Percentage of selected studies per year

Figure  6 shows the percentage of selected studies from each database. It is shown that 7% of studies are related to ACM Digital Library, 65% are related to IEEE Xplore, 5% belong to Science Direct, and 23% belong to Springer Link.

Percentage of selected studies per database

Figure  7 presents the percentage of studies in each type. As can be seen, 61% of the studies were presented at a conference, and 39% were published in journals.

Percentage of selected studies per type database

Regular surveys

In this section, we aim to provide an extensive review of regular surveys conducted in the field. Our goal is to comprehensively analyze and summarize the existing surveys to offer a comprehensive understanding of the subject matter.

Ghazali et al. [ 23 ] presented a novel classification system for job schedulers, categorizing them into three distinct groups: job schedulers for mitigating stragglers, job schedulers for enhancing data locality, and job schedulers for optimizing resource utilization. For each job scheduler within these groups, they provided a detailed explanation of their performance-enhancing approach and conducted evaluations to identify their strengths and weaknesses. Additionally, the impact of each scheduler was assessed, and recommendations were offered for selecting the best option in each category. Finally, the authors provided valuable guidelines for choosing the most suitable job scheduler based on specific environmental factors. However, the survey is not systematic and the process of selecting articles is not clear. Moreover, there is no information about the environment and the platform for implementation or simulation of the surveyed articles.
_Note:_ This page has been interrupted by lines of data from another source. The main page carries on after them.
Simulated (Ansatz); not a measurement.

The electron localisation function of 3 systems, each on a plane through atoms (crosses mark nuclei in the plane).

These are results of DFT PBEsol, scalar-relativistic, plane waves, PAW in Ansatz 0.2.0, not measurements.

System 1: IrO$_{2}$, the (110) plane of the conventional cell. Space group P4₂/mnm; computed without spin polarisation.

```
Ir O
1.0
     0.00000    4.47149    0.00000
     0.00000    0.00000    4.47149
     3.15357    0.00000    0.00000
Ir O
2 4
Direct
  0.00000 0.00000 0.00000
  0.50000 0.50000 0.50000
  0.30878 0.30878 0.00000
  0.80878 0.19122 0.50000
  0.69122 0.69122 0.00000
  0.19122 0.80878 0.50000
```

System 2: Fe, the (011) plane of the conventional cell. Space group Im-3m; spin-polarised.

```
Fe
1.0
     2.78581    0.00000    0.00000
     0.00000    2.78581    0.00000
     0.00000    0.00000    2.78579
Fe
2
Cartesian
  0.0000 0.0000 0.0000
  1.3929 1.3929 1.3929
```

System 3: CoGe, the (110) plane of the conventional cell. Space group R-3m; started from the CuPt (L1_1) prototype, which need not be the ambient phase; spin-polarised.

Abdallat et al. [ 24 ] focused on the topic of job scheduling algorithms in Big Data Hadoop environment. The authors emphasize the importance of efficient job scheduling in processing large amounts of data in real-time, considering the limitations of traditional ecosystems. The paper provides background information on the Hadoop MapReduce framework and conducts a comparative analysis of different job scheduling algorithms based on various criteria such as cluster environment, job allocation strategy, optimization strategy, and quality metrics. The authors present use cases to illustrate the characteristics of selected algorithms and offer a comparative display of their details. The paper discusses popular scheduling considerations, including locality, synchronization, and fairness, and evaluates Hadoop schedulers based on metrics such as locality, response time, and fairness. However, the survey is not systematic and the process of selecting articles is not clear. Also, there is no comparison between these studies’ advantages and disadvantages, and there is no information about the environment and the platform for implementation or simulation of the surveyed articles.

Hashem et al. [ 25 ] conducted a comprehensive comparison of resource scheduling mechanisms in three widely-used frameworks: Hadoop, Mesos, and Corona. The scheduling algorithms within MapReduce were systematically categorized based on strategies, resources, workload, optimization approaches, requirements, and speculative execution. The analysis encompassed two aspects: taxonomy and performance evaluation, where they thoroughly reviewed the advancements made in MapReduce scheduling algorithms. Additionally, the authors highlighted existing limitations and identified potential areas for future research in this domain. However, the survey is not systematic and the process of selecting articles is not clear. Also, there is no information about the environment and the platform for implementation or simulation of the surveyed articles.

Soualhia et al. [ 26 ] analyzed 586 papers to identify the most significant factors impacting scheduler performance. They broadly discussed these factors, including challenges related to resource utilization, and total execution time. Additionally, they categorized existing scheduling approaches into adaptive, constrained, dynamic, and multi-objective groups, summarizing their advantages and disadvantages. Furthermore, they classified scheduling issues into categories like resource management, data management (including data locality, placement, and replication), fairness, workload balancing, and fault-tolerance, and analyzed approaches to address these issues, grouping them into four main categories: dynamic scheduling, constrained scheduling, adaptive scheduling, and others. However, there is no comparison between these studies’ advantages and disadvantages, and there is no information about the environment and the platform for implementation or simulation of the surveyed articles.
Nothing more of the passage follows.